Although Scientific American omitted it, there is some evidence in Ravizza et al.’s article supporting this idea. They found a negative effect of internet use on grades for those students who said it had a negative effect on their grades—but they did not find any effect for students who said their grades would be unaffected. This is consistent with some students being rightfully confident in their ability to learn while using laptops in class. (Some cautions: this study—like most on the subject—was published in a psychology journal using relatively a small N.) Our understanding would benefit from more research on the actual process and mechanisms connecting technology and learning outcomes.

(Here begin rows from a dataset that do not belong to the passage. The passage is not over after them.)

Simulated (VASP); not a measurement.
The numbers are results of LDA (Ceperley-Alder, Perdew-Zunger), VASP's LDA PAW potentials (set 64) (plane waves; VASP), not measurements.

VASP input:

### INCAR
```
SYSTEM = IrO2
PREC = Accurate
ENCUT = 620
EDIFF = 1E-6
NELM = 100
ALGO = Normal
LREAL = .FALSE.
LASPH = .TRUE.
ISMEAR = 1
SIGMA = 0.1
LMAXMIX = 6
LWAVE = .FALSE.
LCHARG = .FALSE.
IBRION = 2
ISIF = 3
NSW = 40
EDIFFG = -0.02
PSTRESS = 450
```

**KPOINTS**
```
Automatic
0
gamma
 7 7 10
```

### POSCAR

Commentary on this research would benefit from more attention to the details of these studies. The mechanisms posited by research are complicated, and important parts of them remain untested. In a class similar to the economics course at West Point, one might decide to ban laptops because a large, randomized, controlled trial showed that, on average, the ban increased grades. But how we justify that policy matters. In cold, utilitarian terms, we can choose to institute a ban because it will help the most students (or provide a huge boost to a minority of students…). But we should acknowledge that this policy may hinder some students who learn better with laptops consider seriously how many of our students this may be. Absent the time and resources to teach students effective technology use, one may decide this tradeoff is reasonable. Too often, it is discussed as if laptops are categorically bad for all students, which is a broader claim than current research supports. With different kinds of courses or groups of students, banning laptops may not have a net-positive effect. The edge cases are untested and even some ban advocates find it plausible. In either case, simplistic “ban vs no ban” debates and experiments prevent us from imagining and evaluating alternatives like teaching study skills. “Laptops are bad for learning” is a catchy polemic, but the studies it is based on support far narrower claims.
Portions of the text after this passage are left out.